In particular, we find the proposed transactions likely will result in accelerated deployment of VoIP service in Adelphia service areas. Comcast and Time Warner currently offer VoIP service, and both have plans to continue their rollouts. Comcast already has launched VoIP service and projects that it will be fully deployed on its own systems in 2006.47 As noted above, while Comcast has not stated when it will initiate upgrades and deployment, it projects that VoIP service will be substantially deployed on the acquired Adelphia systems in 2007. Time Warner’s Digital Phone service has been launched in all of its cable divisions and is available to over three-quarters of homes passed.48 Time Warner also states that it will begin upgrades and initiate deployment of VoIP service in three to six months. In comparison, Adelphia does not offer or have plans to offer cable telephony to any of its customers.49
We also find that the transactions likely would accelerate the completion of upgrades on Adelphia’s systems and the deployment of advanced video services. In particular, we find it likely that the Applicants would be able to provide local VOD content sooner than Adelphia could absent the transactions. Adelphia does not offer local VOD currently and has no plans to provide this type of programming in the near future. At the same time, however, we find that Adelphia, on its own, is continuing to make system improvements and is providing its customers with some of the same advanced video services as Comcast and Time Warner provide.50 Thus, we find it likely that Adelphia, on its own, could continue to provide improvements in its advanced video service offerings.51 It is likely, however, that large-scale upgrades and service improvements would be delayed significantly due to the bankruptcy proceedings. Thus, the transactions likely would accelerate the system upgrades and deployment of new and/or improved services. Although the Applicants have not given definitive time tables for initiating and completing the planned system upgrades and deployment of new and advanced services, we expect that Comcast and Time Warner have sufficient incentives to carry out the proposed improvements in a timely manner, because doing so serves the goal of maximizing revenues and competing effectively with LECs and DBS providers.

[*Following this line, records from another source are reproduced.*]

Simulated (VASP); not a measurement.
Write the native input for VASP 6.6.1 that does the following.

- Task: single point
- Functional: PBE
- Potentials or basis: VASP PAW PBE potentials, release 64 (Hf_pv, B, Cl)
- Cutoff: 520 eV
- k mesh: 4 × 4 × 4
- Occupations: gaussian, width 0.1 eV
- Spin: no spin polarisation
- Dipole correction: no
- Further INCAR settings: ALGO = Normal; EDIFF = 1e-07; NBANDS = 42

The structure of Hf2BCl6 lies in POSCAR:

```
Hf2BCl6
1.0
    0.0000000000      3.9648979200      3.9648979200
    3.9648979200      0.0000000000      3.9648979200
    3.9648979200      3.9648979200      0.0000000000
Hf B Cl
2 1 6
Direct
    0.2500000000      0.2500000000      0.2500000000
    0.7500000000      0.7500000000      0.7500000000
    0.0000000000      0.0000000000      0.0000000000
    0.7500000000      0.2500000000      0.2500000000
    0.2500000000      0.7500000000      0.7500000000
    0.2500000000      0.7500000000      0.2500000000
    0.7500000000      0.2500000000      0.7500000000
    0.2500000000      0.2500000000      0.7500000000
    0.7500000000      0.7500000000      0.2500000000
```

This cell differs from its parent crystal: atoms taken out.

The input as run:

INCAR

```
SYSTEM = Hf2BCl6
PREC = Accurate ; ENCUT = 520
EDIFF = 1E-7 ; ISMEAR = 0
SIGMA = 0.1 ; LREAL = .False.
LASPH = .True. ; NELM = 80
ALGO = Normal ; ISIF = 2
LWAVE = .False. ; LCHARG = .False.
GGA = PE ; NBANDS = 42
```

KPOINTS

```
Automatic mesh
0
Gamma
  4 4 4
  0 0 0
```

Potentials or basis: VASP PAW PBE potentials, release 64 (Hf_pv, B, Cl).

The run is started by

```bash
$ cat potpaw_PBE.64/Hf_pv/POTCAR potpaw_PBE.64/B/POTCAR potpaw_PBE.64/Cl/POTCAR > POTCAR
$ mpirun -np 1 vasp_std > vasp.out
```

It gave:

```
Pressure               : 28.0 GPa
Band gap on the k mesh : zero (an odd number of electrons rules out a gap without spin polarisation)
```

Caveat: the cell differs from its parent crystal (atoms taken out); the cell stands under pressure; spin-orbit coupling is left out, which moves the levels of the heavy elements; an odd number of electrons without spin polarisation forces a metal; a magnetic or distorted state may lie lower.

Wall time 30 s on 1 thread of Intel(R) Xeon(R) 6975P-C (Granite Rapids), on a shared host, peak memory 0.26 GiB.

We are unable to conclude from the information submitted in the record, however, that Comcast and Time Warner will provide significantly better or higher quality high-speed Internet service in Adelphia service areas. While Comcast and Time Warner offer examples of their efforts to innovate and improve their high-speed Internet service offerings, neither provides specific plans to initiate better service or increase penetration rates on Adelphia’s systems. Nor do Applicants explain how their high- speed Internet service is superior to Adelphia’s. Unlike VoIP service, which Adelphia does not offer, as of year-end 2004, Adelphia offered high-speed Internet service to approximately 97% of homes passed by its plant.52 In addition, Adelphia’s current high-speed Internet offerings appear to be comparable to Time Warner’s and Comcast’s.53 In 2005, Adelphia increased its subscribership for high-speed Internet service by 24% to 1.6 million.54 Therefore, we do not give weight to the claim that the transactions will result in faster deployment, higher penetration rates, or better quality high-speed Internet service.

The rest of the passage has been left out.